Valuable Information for Commercial Real Estate Investors
The San Joaquin Valley in the heart of California is the state’s top agricultural producing region, sometimes called “the nation’s salad bowl” for the great array of fruits and vegetables grown in its fertile soil. The region is bordered on the west by the coastal mountain ranges. Its eastern boundary joins the southern two-thirds of the great Sierra Nevada mountain range, which features Yosemite, Kings Canyon, and Sequoia National Parks.
Counties, Cities, Population
Eight counties comprise the San Joaquin Valley, including all of Kings County; most of Fresno, Kern, Merced and Stanislaus counties; and, portions of Madera, San Luis Obispo, and Tulare counties. This growing region is the third most populous out of ten regions. The largest cities are Fresno, Bakersfield, Modesto, and Stockton. Some of California’s poorest cities are in Fresno, Kern, and Tulare counties. At its northern end, the San Joaquin Valley borders the southern end of the Sacramento Valley. To the west, south, and east, the region extends to the edges of the valley floor.
Native peoples include the Mono and Yokut tribes. Native lands include the Tule River Indian Reservation in Tulare County; Cold Springs Rancheria, Table Mountain, and Big Sandy reservations in Fresno County; and, Santa Rosa Rancheria in Kings County.
Interstate and Highways
Interstate 5 and State Highway 99 are the major north-south routes that run the entire length of the valley. Other main routes include State Highways 33, 41, 43, 65, 132, 140, 178, 180, and 198.
The San Joaquin Valley is California’s leading agricultural producing region, and five of its counties – Fresno, Kern, Tulare, Merced, and Stanislaus – rank among the state’s top 10 counties in farm production value. Oil and gas also are important industries in the San Joaquin region. The deepest wells and about half of the largest oil fields are found in Kern County, as is the Elkhorn Hills Naval Petroleum Reserve. Geological studies indicate that Kings County may have a larger reserve of Monterey shale beneath its surface than North Dakota. Lemoore Naval Air Station is in Kings County and is home for the Pacific Strike Fighter Wing. Many other companies make their headquarters in the valley including manufacturing industries, who like the central location for shipping purposes.
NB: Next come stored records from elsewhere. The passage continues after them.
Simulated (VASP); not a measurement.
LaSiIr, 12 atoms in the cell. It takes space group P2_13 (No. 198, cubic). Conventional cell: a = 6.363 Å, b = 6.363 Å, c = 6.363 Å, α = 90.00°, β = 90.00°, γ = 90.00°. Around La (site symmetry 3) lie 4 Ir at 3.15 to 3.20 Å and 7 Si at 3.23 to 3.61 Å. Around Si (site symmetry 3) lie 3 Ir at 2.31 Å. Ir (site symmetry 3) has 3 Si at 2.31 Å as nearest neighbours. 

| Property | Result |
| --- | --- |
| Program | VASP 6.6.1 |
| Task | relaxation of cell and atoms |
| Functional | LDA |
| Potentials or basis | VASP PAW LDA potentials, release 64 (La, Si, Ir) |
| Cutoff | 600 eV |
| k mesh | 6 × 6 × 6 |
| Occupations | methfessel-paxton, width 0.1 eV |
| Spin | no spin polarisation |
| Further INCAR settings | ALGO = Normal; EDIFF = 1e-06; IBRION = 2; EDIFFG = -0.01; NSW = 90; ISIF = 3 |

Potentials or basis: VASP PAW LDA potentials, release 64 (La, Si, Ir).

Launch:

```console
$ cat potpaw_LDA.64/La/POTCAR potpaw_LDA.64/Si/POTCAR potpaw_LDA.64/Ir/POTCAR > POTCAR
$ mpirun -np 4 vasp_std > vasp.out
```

Those who live in the Central Valley find plenty to do from fine restaurants, to world-class entertainment, to unique events. The World Ag Expo in Tulare County is the largest agricultural exposition in the world, annually bringing in over 100,000 people over a three-day period. However, the largest influx of visitors come from drive-through tourists — folks who are traveling through the valley to major cities like San Francisco, Los Angeles, and Sacramento. Or maybe they are heading west to the beach or east to Yosemite. While driving through this great valley, they stop, eat, drink, and sleep overnight bringing valuable income into the economy.
Climate and Geography
Well-suited for farming, the San Joaquin Valley is hot and dry in summer with long, sunny days. Winters are moist and often blanketed with heavy fog. The broad, flat valley is ringed by the Diablo and Coast Ranges on the west and the Sierra Nevada foothills on the east. Habitat includes vernal pools, valley sink scrub and saltbush, freshwater marsh, grasslands, arid plains, orchards, and oak savannah. The growth of agriculture in the Central Valley has converted much of the historic native grassland, woodland, and wetland to farmland.
The major river is the San Joaquin, with tributaries of the lower Stanislaus, Tuolumne, Merced, and Fresno rivers. The southern portion of the valley includes the Kings, Kaweah, and Kern rivers, which drain into closed interior basins. No significant rivers or creeks drain into the valley from the Coast Range. The California Aqueduct extends the entire length of the Central Valley.
Flora and Fauna
Historically, millions of acres of wetlands flourished in the region, but stream diversions for irrigation dried up all but about five percent. Precious remnants of this vanishing habitat are protected in the San Joaquin Valley in public parks, reserves, and wildlife areas. Seasonal wetlands are found at the Kern National Wildlife Refuge west of Delano, owned by the U.S. Fish and Wildlife Service. They attract a variety of ducks, shorebirds, and songbirds, as well as peregrine falcons.
The Tule Elk State Reserve west of Bakersfield, owned by the state Department of Parks and Recreation, features the habitat of the tule elk — natural grassland with ponds and marshes. The reserve sustains four endangered species: the San Joaquin kit fox; blunt-nosed leopard lizard; San Joaquin antelope squirrel; and, the Tipton kangaroo rat. It also includes the threatened plant Hoover’s woolystar and other rare species, such as the western pond turtle, tricolored blackbird, and the northern harrier hawk.